Skip to contents

This vignette lists some common issues that one should pay attention to when implementing a Learner.

Ordering Features

When implementing the private $.predict() method it is a good idea to retrieve the columns in the same order as they were during $.train(). While this might not matter in most cases, we have encountered examples where this was necessary to ensure that the learner worked as expected. For this purpose, the ordered_features helper function exists that is also used in the learner template.

Accessing Internals From $state

Sometimes, one needs additional information during $predict() that might not be stored in the machine learning model itself. In such cases, one might be tempted to access data from the $state of a Learner beyond $state$model. However, this is a rather internal data structure and some parts of the state are e.g. only available after a manual $train() call, but not during resample(). This is done for efficiency reasons.

If you need additional information, there are two options:

  1. You can make the private $.train() method return a list() with the actual model and additional metadata so that both is available during $.train().
  2. You can store additional information in the attributes of the upstream model. This should use an attribute name that does not conflict with other attributes. You can, e.g., use "mlr3_info".

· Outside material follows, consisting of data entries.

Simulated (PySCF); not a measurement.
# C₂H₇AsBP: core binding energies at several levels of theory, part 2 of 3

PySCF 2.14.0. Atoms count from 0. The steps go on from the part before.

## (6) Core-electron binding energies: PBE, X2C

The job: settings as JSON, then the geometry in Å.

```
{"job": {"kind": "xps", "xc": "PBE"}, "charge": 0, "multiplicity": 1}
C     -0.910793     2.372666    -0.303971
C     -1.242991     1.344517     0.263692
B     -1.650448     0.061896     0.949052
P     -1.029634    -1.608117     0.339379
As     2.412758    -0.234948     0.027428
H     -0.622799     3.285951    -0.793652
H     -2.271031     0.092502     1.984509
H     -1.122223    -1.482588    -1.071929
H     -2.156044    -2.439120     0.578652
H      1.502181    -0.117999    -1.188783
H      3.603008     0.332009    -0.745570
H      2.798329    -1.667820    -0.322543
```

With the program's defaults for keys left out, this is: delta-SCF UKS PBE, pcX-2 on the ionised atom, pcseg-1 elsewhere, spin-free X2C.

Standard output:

Default vs. Initial Parameters

When creating a parameter (via p_dbl() and friends), there are two similar arguments that can be specified, namely init and default. On the one hand, the argument default should describe the default value that the upstream package uses when no specific value is set. E.g., if one were to connect the linear model to mlr3, the default for the parameter singualr.ok can be accessed via formals(lm)$singular.ok. Note that these default values do not set any specific parameter values in the $param_set of the Learner. On the other hand, the init field describes to what the parameter value should be initialized to (so it is then also accessible via learner$param_set$values$<id>). By default, it is not initialized to any value, which means that the default behavior is used.

Complex Defaults

When annotating the default value for a parameter (argument default) in the ParamSet, there are cases where defaults are complex expressions such as sample.int(10000L). In such cases, it is ok to not specify any default value for the parameter, which paradox then interprets as having a complex default.